October 2024 — Monthly analysis of Russian fossil fuel exports and sanctions

By Vaibhav Raghunandan, Europe-Russia Analyst and Research Writer, and Luke Wickenden, Energy Analyst

While Russian revenues continued their slide, revenues from seaborne crude oil soared for the first time in four months

Key findings

  • Russia’s monthly fossil fuel export revenues dropped 4% to EUR 620 mn per day in October. 
  • In October, Russia’s monthly export revenues from seaborne crude oil saw a 10% rise, the first in four months, to EUR 210 mn per day. 
  • France was the largest importer of Russian fossil fuels within the EU in October, importing Russian LNG worth EUR 233 mn.
  • In October, 399 vessels exported Russian crude oil and oil products, of which 222 were ‘shadow’ tankers. 30% of  these ‘shadow’ vessels were at least 20 years old.  
  • From the period of the introduction of the EU sanctions in December 2022 to the end of October 2024, thorough enforcement of the price cap would have cut Russia’s export revenues by 8% (EUR 23.98 bn). In October alone, full enforcement of the price cap would have cut revenues by 8% (approximately EUR 0.8 bn).
  • A lower price cap of USD 30 per barrel (still well above Russia’s production cost, which averages USD 15 per barrel) would have slashed Russia’s oil export revenue by 25% (EUR 71 bn) from the start of the sanctions until the end of October 2024. A USD 30 per barrel price cap would have slashed Russian revenues by 22% (EUR 2.67 bn) in October alone.

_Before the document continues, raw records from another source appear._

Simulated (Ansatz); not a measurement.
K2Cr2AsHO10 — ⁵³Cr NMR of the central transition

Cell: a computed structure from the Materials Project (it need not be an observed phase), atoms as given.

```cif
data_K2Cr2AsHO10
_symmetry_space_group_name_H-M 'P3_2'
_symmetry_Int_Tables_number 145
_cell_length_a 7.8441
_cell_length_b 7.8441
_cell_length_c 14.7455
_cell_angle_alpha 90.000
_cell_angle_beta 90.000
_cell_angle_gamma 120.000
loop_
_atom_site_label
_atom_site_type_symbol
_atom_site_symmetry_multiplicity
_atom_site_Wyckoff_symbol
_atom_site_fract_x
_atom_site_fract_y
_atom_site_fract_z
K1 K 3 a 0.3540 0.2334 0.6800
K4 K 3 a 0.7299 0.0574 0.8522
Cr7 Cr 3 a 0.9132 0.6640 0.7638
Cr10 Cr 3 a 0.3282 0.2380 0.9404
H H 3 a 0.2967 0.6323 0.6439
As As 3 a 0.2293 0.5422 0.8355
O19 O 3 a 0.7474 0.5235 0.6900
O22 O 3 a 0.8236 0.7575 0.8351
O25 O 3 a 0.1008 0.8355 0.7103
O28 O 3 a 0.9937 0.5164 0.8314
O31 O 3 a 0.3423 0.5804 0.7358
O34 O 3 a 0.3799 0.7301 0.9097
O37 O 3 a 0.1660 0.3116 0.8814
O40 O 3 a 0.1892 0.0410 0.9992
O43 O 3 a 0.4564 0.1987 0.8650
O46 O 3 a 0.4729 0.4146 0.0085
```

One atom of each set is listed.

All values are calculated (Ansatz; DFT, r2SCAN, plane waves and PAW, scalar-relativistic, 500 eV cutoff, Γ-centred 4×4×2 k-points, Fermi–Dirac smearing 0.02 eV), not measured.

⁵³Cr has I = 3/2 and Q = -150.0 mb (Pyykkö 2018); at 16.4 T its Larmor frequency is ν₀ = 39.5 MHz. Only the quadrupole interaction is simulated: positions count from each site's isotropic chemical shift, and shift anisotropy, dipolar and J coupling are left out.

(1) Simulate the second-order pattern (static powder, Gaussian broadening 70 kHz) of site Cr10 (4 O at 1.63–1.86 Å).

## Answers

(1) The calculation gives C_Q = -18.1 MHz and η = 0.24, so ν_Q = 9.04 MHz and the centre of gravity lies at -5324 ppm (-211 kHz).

Trends in total export revenue

  • In October, Russia’s monthly fossil fuel export revenues dropped 4% to EUR 620 mn per day. 
  • Revenues from seaborne crude oil (EUR 210 mn per day) saw a 10% month-on-month rise — the first in four months. There was a 6% month-on-month rise in the volume of exports in October.  
  • Revenues from crude oil via pipeline (EUR 71 mn per day) dropped by 5% in October.
  • Russian revenues from seaborne oil product exports saw a sharp 14% month-on-month decline, to EUR 176 mn per day in October. 
  • Russia’s LNG export revenues increased by 7% month-on-month to EUR 46 mn per day. 
  • At the same time, Russian revenues from pipeline gas saw a 10% month-on-month decline, to EUR 64 mn per day. 
  • Russian revenues from coal exports continued to slide in 2024, dropping by 13% month-on-month to EUR 50 mn per day as the Russian coal market faces a liquidity crisis and logistical difficulties such as rising costs of railway, freight, and port services, which have squeezed the margins for sellers in Western Russia.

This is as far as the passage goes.